The brilliance of the play is that it constantly surprises us, pulls us up short, startles and arrests and jolts. The obvious scenario for a play about the home HIV test, where a gay couple of long-standing must come to terms with the recent risky behavior of one or both, is nowhere to be found in Test. Instead, King and LoCasto remind us that all kinds of people will be using this test, and that it will conjure all kinds of disparate, complex emotions. I don’t really want to give away who the characters of Test are; discover them for yourself when you see it or read it (Test is coming to Indie Theater Now soon). I will tell you that you will find many individuals to empathize with in this hour-long work of theatre, testament to the excellence of writing that consistently shirks cliche, two-dimensionality, or easy answers.

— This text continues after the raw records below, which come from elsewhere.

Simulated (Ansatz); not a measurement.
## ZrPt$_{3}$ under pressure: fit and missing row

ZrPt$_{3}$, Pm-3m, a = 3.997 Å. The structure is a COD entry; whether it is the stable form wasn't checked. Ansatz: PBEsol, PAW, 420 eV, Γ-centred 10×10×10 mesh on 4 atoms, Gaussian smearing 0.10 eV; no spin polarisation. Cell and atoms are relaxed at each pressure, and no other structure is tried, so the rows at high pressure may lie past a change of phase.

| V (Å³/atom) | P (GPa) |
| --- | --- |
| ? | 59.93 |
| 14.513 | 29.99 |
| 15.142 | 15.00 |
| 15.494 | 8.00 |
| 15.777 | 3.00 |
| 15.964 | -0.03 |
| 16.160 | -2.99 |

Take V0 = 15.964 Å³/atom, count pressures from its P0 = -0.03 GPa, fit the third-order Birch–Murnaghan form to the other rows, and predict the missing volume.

King has directed the piece with economy and intelligence, and she’s brought together a top-notch cast who really inhabit the characters vividly; these actors take us on the frightening journey toward truth and knowledge as each of the play’s couples await their results. King herself plays one of Test‘s three female characters, along with Michelle Ramoni and Mary Erwin; all three do a magnificent job mining the panic and very real fear of what may happen if the results prove positive. Joe Hutcheson, TC Corwin, and Jeremy Neal play heterosexual men of different ages and life situations, each bringing great insight and compassion to their portrayals. A diverse array of gay men are also represented (this is the Left Out Festival, after all), and they are played by Neal, KC Weakley, Donny Repsher, Peter Straus, and (in two different roles) Anthony Romeo. This ensemble is extraordinary.

It makes for a moving, thought-provoking, and (surprisingly, against the odds) funny evening—indisputably one of the most memorable theater experiences of 2013. Test lets you ponder, with these fascinating characters, what you might do if you discovered something as scary and life-changing about yourself as what the home HIV test reveals, along with the more telling question: Do you really want to know?